Cursive Is Dead, Long Live Typing With Our Keyboard-Pushers!
Cursive, which you might have heard about from someone who lived in the old days, was also known as "making squiggly things" with your writing implement, ideally a quill, upon some yellow-stained parchment. You might have described it colloquially as "big girl/boy writing." You probably learned how to do it around the time that you stopped wetting the bed and crying at recess and wearing a powdered wig, or at least, that's what we hear. There was special really big paper for it, with lines! But don't worry about that, because cursive is practically dead nowadays.
The New York Times, which has a thought-provoking piece on the mysterious dying art, quoted a third grade teacher who spoke of the devastating condition facing today's human children.

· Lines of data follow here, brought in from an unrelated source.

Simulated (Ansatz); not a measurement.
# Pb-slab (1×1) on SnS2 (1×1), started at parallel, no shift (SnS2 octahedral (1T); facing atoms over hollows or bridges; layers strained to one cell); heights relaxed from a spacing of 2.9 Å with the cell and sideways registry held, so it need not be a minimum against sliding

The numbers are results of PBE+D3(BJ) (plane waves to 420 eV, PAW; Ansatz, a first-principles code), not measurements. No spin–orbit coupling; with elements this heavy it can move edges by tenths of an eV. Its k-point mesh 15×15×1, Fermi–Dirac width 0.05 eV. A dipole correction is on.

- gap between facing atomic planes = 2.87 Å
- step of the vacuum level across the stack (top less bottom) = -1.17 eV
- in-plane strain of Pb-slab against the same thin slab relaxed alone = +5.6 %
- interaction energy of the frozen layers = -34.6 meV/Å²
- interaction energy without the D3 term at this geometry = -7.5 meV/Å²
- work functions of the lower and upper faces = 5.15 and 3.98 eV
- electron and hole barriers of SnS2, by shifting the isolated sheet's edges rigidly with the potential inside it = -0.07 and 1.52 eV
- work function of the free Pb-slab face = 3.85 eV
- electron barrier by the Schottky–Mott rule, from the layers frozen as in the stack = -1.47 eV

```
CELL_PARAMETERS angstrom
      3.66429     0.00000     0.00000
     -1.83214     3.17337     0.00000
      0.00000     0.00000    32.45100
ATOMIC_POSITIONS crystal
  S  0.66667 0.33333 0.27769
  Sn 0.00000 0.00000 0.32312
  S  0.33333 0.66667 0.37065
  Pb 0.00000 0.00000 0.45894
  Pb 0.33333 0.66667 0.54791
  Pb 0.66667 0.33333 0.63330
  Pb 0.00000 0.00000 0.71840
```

"The majority of students cannot write in cursive, nor can they read it. At the same time, their printing skills are awful. Not only is it difficult for me to read, they themselves often cannot read back their own notes."
However, this is not what you might think. This is not because students are idiots now. This is because cursive sucks! And, in our modern day keyboard- and smartphone-focused lifestyles, we simply don't need it. Like the vestigial tails of our evolutionary youth, holding a pen or pencil, writing on those reminders of tree death we call "paper," forming the odd curlicue letters that are harder to comprehend than an especially difficult CAPTCHA when all you want to do is buy the freaking LCD Soundsystem tickets, is simply not important now. Cursive abilities have fled from our human forms because, it seems, we no longer need them. Except for signing our names on bills and stuff, which is really just putting a pen in a fist and swirling it around a bit on something flat. And who knows how long that fun will last?
While the New York Times confronts the unforseen challenges -- will we lose important handwriting motor skills? Will forgers thrive? What if someone has to read the Constitution? -- we confronted the forseen. Each of us, ranging in age from 19 to an extremely youthful thirtysomething, attempted to write cursive. Our brains flexed, our hands throbbed. We had no idea what to do. This is what arose. (We were all sober.)
Truthfully, it was hard, even for the eldest of us. Truthfully, holding a pen is hard, too, and pressing it to paper to make things called letters even harder. We don't write on paper much in these parts. Nor do we need to. We enjoy the clacking of the keys, the mutuality at which we form thoughts and sentences, the lack of ink dappling our nubile fingertips, a/k/a, keyboard pushers. Anything else just feels kind of...slow. So if progress has killed cursive, then, well...R.I.P., cursive. We don't write on cave walls anymore, either, at least, the majority of us don't.
Onward and upward, keyboard soldiers! Until those fingers fall off and are replaced with something better.